Lot Essay
Born in 1930, Sadequain is considered one of South Asia's most important modern artists. While much of his work is broadly figurative, the formal qualities of calligraphy, so integral to visual and literary culture in Pakistan, dominate his aesthetic oeuvre. Whether as literal text in his paintings and drawings through quatrains of poetry or verses from the Holy Quran, or as a compositional tool for his abstracted figures, calligraphy is at the heart of Sadequain’s practice.

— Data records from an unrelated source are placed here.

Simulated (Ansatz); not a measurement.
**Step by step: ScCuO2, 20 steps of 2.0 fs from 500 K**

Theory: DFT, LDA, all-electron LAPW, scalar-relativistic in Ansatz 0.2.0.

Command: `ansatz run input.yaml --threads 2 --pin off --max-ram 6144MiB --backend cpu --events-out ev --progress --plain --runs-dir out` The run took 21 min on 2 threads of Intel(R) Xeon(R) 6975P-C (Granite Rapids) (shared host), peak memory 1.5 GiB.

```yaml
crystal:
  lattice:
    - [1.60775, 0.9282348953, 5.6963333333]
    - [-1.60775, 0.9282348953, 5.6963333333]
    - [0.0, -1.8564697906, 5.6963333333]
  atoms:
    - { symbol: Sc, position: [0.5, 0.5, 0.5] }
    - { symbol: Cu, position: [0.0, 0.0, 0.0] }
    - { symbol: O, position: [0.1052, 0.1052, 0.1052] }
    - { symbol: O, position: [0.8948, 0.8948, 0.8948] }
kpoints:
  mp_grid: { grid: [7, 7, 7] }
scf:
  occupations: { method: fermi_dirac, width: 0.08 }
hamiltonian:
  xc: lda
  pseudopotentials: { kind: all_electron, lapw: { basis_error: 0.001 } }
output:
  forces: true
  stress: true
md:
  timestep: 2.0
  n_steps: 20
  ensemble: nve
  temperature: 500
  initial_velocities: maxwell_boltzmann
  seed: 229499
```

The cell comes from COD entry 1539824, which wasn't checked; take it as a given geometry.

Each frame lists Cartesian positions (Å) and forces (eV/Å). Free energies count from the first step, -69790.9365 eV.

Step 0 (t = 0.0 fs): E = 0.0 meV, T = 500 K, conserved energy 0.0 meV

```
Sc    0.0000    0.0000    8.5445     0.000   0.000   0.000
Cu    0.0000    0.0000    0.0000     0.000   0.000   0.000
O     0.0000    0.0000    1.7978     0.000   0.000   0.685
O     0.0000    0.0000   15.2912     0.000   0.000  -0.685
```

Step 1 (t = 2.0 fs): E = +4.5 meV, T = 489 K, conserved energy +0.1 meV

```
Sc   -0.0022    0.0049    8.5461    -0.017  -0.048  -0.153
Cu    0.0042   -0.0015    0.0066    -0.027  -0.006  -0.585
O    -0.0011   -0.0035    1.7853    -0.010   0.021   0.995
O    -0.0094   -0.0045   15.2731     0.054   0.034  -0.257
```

Calligraphy is a critical component of Pakistani modernism, and was used by modern artists like Sadequain, Ismail Gulgee and Anwar Jalal Shemza in their work, harnessing its raw potency in different ways. What was particular to Sadequain's use of calligraphy, however, was the scale in which he worked. The monumentality of his work was unsurpassed, and the mural format was a cornerstone of his oeuvre. Sadequain’s large-format murals may be viewed in many of Pakistan's public institutions and historic buildings such as Frere Hall and the State Bank of Pakistan in Karachi, the Islamabad Sports Complex and the Lahore Museum, Punjab Public Library and Punjab University in Lahore. Sadequain "[...] intuitively declined the miniature, firstly because his talents demanded much bigger dimensions of space, much bigger brushes and knives and tubes of pigments, and secondly because it was impossible for him to arrest his growth and reduce himself to a mere illustrator. He wanted to create" (Y. Said, quoted in I. Dadi, Modernism and the Art of Muslim South Asia, 2010, p. 155).
For Sadequain, his calligraphic works became more potent when he was able to work in larger formats, as space was required to allow his creativity to expand organically. Untitled (Surah Al-An'am and Surah Anbiya), painted in 1981, embodies this monumental calligraphic style. At over thirteen feet wide, Sadequain has transposed his mural format onto an enormous canvas. The text, read in three parts from right to left, is taken verses of the sixth chapter or Surah Al-An'am and the twenty-first chapter or Surah Anbiya of the Holy Quran. Translated roughly, it reads, "In the name of God, the merciful and compassionate / All praise is for Allah who created the heavens and the earth and established the darkness and light / And we made every living thing from water”. In the central panel of text, where the verse refers to heaven and earth, Sadequain cleverly ensconces a map of the world within the curling letters, and surmounts them with several stars and heavenly bodies.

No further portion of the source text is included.